Try running the algorithm yourself. Feed it different subsequences and look at the trace to see if you can figure out how it works.

Understanding this algorithm is not a simple task. Here’s how I understand it.

For each number in the sequence, we do this: Each number “decides” if it wants to use the previous subarray sum, or if it wants to start a new subarray from scratch. At every comparison, it also checks to see if its subarray sum is higher than any previous one.

Let’s look at an example – the sequence 1,-2,3,-1,2.

We iterate through the numbers, starting at the second number in the sequence (-2).

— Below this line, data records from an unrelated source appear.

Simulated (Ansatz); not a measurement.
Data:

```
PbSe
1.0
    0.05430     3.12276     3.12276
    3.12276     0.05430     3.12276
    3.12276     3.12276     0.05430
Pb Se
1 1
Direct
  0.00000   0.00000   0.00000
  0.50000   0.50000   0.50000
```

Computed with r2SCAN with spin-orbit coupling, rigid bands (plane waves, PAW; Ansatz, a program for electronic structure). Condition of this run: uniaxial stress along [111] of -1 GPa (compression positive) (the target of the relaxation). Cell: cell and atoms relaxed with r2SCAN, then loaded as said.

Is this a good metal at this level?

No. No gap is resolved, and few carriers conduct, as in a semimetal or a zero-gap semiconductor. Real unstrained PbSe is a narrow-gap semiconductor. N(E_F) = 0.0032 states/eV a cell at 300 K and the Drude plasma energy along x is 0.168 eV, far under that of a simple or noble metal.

At this point, the maximum subarray sum seen so far is 1 - the sum of the first element in the sequence. This is also the previous subarray sum. The new subarray sum of -1 is passed to the next number. This is the sum of the current subarray [1,-2].

The next number (3) gets the previous subarray sum of-1: We start a new sequence at this point. The current subarray is  and the current subarray sum is 3. The maximum subarray sum is also updated, since 3 is higher than everything we had before.

The next number (-1) is passed the previous subarray sum of 3: Now the subarray is [3,-1] and the subarray sum is 2. Do you see how this goes now?

The last number is passed the subarray sum of 2: The subarray at this point is [3,-1,2] and the subarray sum is 4. The max_so_far variable is updated to read 4.

At this point the sequence has ended and max_so_far is returned - which is 4. This is the highest subarray sum of the sequence, and the subarray was [3,-1,2].

And that’s it!